Manzanita Canyon 2019 - one year later!
We checked in on some of our restoration plots in Manzanita Canyon in April 2019—one year after our Prop 1 project with San Diego Canyonlands (Fig. 1) and Ocean Discovery Institute ended. The project aimed to increase the climate resilience of an urban canyon and community through combined restoration, stewardship and science efforts. In the spring of 2016, we surveyed the plant communities of six 100m2 plots slated for restoration and six adjacent 100m2 reference plots (download plant data). Over the next two winters, native perennial shrubs were planted throughout the canyon. We sampled our 12 plots each spring to determine how restoration activities were influencing plant community structure.
Our project ended in July 2018, and we concluded that native plantings were shaping community structure, but that restoration takes time—with a canyon-wide planting survival of about 50% and only 1-2 years of growth for surviving plants, our restored plant communities remained significantly different from the reference communities. Our recent post-project check-in confirmed this and revealed a couple of recommendations.
Reference plant communities
There were no significant changes in the reference plot plant communities throughout the project (P>0.88; Fig. 2) largely due to the dominance of long-lived native perennial plants (Fig. 3). These plots model what we hope to see in the restoration sites—cover of plants that are tolerant of fire and drought, and that offer year-round habitat values and other ecosystems services, such as carbon storage, erosion control, and uptake of nutrients and contaminants that may be in urban runoff.
Restored vs. reference plant communities
Restored plant communities have become more similar to reference communities since 2016, thanks to dedicated planting efforts and growth of plantings, but the two plot types remain very distinct from one another (P<0.02; Fig. 2).
Reference communities support a greater coverage of woody natives (Fig. 3,4) such as scrub oak, laurel sumac, California lilac, desert broom, lemonade berry and black sage. Meanwhile, restored communities tend to have greater coverage of invasive annual plants (Fig. 3,4), such as black mustard, shortpod mustard and wild radish—all annuals that grow and flower quickly in winter rains and then die, spending most of the year as standing dry stalks that increase fire fuel loads.
Trajectory of restored plant communities
There were neglibible changes within the restored plant communities from year to year (P>0.30), mostly due to the consistency of annual weeds each year. There was however a more obvious change when the plant community of 2016 was compared to 2019 (P=0.10) due to the addition of native plantings in 2017 and 2018, and the continued growth of surviving plantings.
Plant cover increased from when we began in 2016 and when we sampled in spring 2019, including the cover of woody native perennials (Fig. 4A,B;5), illustrating that our cumulative efforts initiated change in canyon restoration areas.
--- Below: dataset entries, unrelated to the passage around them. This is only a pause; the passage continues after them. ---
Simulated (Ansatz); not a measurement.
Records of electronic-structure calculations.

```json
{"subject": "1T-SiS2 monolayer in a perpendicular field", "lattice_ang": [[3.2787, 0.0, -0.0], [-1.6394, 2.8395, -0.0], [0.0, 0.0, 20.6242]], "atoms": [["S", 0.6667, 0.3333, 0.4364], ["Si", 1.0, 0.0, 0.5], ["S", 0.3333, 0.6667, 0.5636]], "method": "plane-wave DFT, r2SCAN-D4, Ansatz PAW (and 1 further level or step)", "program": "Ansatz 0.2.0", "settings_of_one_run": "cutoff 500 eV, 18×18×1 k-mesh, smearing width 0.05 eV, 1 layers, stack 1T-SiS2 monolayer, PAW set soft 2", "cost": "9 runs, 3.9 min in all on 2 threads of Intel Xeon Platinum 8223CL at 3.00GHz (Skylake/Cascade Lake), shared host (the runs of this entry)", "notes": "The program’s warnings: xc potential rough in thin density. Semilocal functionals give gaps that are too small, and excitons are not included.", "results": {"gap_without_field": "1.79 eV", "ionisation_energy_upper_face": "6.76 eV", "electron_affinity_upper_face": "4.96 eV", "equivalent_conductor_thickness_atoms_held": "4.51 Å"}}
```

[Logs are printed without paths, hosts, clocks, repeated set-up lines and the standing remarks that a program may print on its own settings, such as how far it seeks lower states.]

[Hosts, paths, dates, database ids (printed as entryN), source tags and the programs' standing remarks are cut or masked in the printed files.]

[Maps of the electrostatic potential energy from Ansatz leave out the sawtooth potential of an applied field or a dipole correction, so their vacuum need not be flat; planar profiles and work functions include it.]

Plant diversity was always higher in restoration plots due to the wide variety of invasive annuals that grow in the more degraded areas of the canyon. Plant diversity continued to increase from 2016 to 2019, likely due to the addition of native plantings in restoration plots (Fig. 4C). Importantly, the least change in plant community structure occurred between the last year of planting (2018) and our check-in visit this year, revealing that growth and spread of natives, without human assistance, may be a much slower process (Fig. 2).
Our check-in revealed that continued planting and maintenance would help to drive the trajectory of restoration from disturbed to mature coastal sage scrub, and continued monitoring would be valuable to track progress and indicate when interventions are needed.